Congress eyes NASA 'blob of bureaucracy'
By Times Wires
© St. Petersburg Times
published August 24, 2003
CAPE CANAVERAL, Fla. - The report into the shuttle Columbia disaster will look hauntingly familiar to those who lived through the agony of Challenger.
Technical defects and bad management at NASA brought down both ships. But this time, two key members of Congress indicate they are ready to force drastic changes in the safety of human spaceflight.
"It's going to require us to knock some heads and to affix some accountability and to make sure certain people are let go and make sure changes are made. There's nothing that resists change more than a huge blob of bureaucracy," said Rep. Dana Rohrabacher, chairman of the House Science Subcommittee on Space and Aeronautics.

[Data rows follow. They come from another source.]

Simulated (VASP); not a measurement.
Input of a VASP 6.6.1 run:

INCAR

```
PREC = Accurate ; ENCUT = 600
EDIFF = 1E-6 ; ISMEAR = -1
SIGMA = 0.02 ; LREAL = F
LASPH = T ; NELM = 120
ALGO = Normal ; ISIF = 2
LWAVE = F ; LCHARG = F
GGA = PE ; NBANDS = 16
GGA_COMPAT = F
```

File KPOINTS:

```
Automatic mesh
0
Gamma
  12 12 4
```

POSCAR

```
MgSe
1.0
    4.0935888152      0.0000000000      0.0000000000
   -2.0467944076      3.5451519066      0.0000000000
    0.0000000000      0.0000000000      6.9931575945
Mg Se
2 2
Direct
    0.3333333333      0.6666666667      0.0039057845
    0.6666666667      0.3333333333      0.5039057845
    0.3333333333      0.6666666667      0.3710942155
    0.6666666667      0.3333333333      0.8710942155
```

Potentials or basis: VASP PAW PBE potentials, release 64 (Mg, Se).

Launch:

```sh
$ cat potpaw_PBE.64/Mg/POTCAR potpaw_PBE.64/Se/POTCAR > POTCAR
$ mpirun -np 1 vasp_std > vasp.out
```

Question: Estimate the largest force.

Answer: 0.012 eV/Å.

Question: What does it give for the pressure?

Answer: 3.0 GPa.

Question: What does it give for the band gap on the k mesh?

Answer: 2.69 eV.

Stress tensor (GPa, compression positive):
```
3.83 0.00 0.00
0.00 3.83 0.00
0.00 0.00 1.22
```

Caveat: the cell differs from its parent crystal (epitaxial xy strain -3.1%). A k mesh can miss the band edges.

Both he and Sen. Bill Nelson of the Committee on Commerce, Science and Transportation have been periodically briefed by the Columbia Accident Investigation Board, led by retired Navy Adm. Harold Gehman Jr. The panel will issue its report on Tuesday, and it promises to be hard-hitting.
"What used to be a muscled and strong work force and agency, aimed at the future and aimed at conquering space, is what Adm. Gehman has been telling us is now a blob of bureaucracy that is incompetent at overseeing manned spaceflight," said Rohrabacher, a California Republican.
Nelson, a Florida Democrat who flew on Columbia just days before the Challenger disaster, notes worriedly: "This is a situation where the entire human space program is on the line."
The Columbia board spent nearly twice as many months as the Challenger probe and took a harder, harsher look at the entire shuttle program.
The Gehman board will "start to peel back the onion" of not only the technical reasons for the Columbia disaster but also NASA's communication and decision-making breakdowns, the senator said. A more permanent investigation to follow up on those deeper issues is a good idea, too, Nelson said.
Approximately 250 pages, the report will be full of details about the persistent shedding of fuel-tank foam insulation over the decades. In particular, it will focus on the 11/2-pound piece that broke off during Columbia's mid January launch and punched a hole the size of a dinner plate in the edge of the left wing. Two weeks later, that hole let in atmospheric gases heated thousands of degrees, melting the wing from inside out. The spacecraft broke apart on its return to Earth, killing the seven astronauts.
Technical issues should be easy to resolve, compared with the organizational problems that lay at the heart of the Columbia disaster, a NASA culture that prevents low-level employees from speaking out and fosters intimidation, according to investigators.
Diane Vaughan, a Boston College sociologist and author of The Challenger Launch Decision, said it's clear that the changes made by NASA after the 1986 shuttle accident did not go far enough. The space agency's can-do attitude still existed to the extreme when Columbia disintegrated on Feb. 1, she said.
Vaughan is heartened that the 13-member board directed by Gehman has spent seven months looking into the Columbia accident, compared with the four-month Challenger inquiry. Gehman and his group of safety specialists and scientists have spent $20-million on the Columbia probe.
Many of the board's members are professional investigators, and their approach seems to be "much more hands-on," Vaughan said.
But she noted: "The crux of the matter doesn't rest so much with the board's report, but what NASA does with it afterward."